As with many other situations in analytic number theory, we can exploit the fact that certain assertions (such as approximate independence) can become significantly easier to prove if one only seeks to establish them on average, rather than uniformly. For instance, given two random variables ${\mathbf{X}}$ and ${\mathbf{Y}}$ of number-theoretic origin (such as the random variables ${\mu(\mathbf{n})}$ and ${\mu(\mathbf{n}+1)}$ mentioned previously), it can often be extremely difficult to determine the extent to which ${\mathbf{X},\mathbf{Y}}$ behave “independently” (or “conditionally independently”). However, thanks to second moment tools or entropy based tools, it is often possible to assert results of the following flavour: if ${\mathbf{Y}_1,\dots,\mathbf{Y}_k}$ are a large collection of “independent” random variables, and ${\mathbf{X}}$ is a further random variable that is “not too large” in some sense, then ${\mathbf{X}}$ must necessarily be nearly independent (or conditionally independent) to many of the ${\mathbf{Y}_i}$, even if one cannot pinpoint precisely which of the ${\mathbf{Y}_i}$ the variable ${\mathbf{X}}$ is independent with. In the case of the second moment method, this allows us to compute correlations such as ${{\mathbb E} {\mathbf X} \mathbf{Y}_i}$ for “most” ${i}$. The entropy method gives bounds that are significantly weaker quantitatively than the second moment method (and in particular, in its current incarnation at least it is only able to say non-trivial assertions involving interactions with residue classes at small primes), but can control significantly more general quantities ${{\mathbb E} F( {\mathbf X}, \mathbf{Y}_i )}$ for “most” ${i}$ thanks to tools such as the Pinsker inequality.

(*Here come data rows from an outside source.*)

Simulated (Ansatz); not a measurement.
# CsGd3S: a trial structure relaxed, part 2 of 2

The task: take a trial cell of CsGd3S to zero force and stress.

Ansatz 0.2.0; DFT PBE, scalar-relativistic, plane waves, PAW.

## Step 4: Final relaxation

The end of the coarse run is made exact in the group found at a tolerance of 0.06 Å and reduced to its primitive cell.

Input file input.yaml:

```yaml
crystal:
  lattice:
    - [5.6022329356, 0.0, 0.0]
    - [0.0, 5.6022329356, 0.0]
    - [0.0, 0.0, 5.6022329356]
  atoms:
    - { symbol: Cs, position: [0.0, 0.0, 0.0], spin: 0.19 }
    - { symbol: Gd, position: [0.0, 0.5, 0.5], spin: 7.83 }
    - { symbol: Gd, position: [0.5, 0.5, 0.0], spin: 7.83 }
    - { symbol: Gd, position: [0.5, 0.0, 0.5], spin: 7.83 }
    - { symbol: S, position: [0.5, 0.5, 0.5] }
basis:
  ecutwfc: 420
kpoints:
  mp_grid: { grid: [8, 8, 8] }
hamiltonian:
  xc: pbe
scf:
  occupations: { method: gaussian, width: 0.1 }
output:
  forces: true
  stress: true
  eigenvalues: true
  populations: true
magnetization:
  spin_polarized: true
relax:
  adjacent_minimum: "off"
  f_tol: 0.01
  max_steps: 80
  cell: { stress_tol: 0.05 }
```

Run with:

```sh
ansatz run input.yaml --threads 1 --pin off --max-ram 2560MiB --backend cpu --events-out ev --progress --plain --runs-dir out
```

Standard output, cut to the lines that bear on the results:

I’ve just uploaded to the arXiv my paper “Equivalence of the logarithmically averaged Chowla and Sarnak conjectures“, submitted to the Festschrift “Number Theory – Diophantine problems, uniform distribution and applications” in honour of Robert F. Tichy. This paper is a spinoff of my previous paper establishing a logarithmically averaged version of the Chowla (and Elliott) conjectures in the two-point case. In that paper, the estimate

$\displaystyle \sum_{n \leq x} \frac{\lambda(n) \lambda(n+h)}{n} = o( \log x )$

as ${x \rightarrow \infty}$ was demonstrated, where ${h}$ was any positive integer and ${\lambda}$ denoted the Liouville function. The proof proceeded using a method I call the “entropy decrement argument”, which ultimately reduced matters to establishing a bound of the form

$\displaystyle \sum_{n \leq x} \frac{|\sum_{h \leq H} \lambda(n+h) e( \alpha h)|}{n} = o( H \log x )$

whenever ${H}$ was a slowly growing function of ${x}$. This was in turn established in a previous paper of Matomaki, Radziwill, and myself, using the recent breakthrough of Matomaki and Radziwill.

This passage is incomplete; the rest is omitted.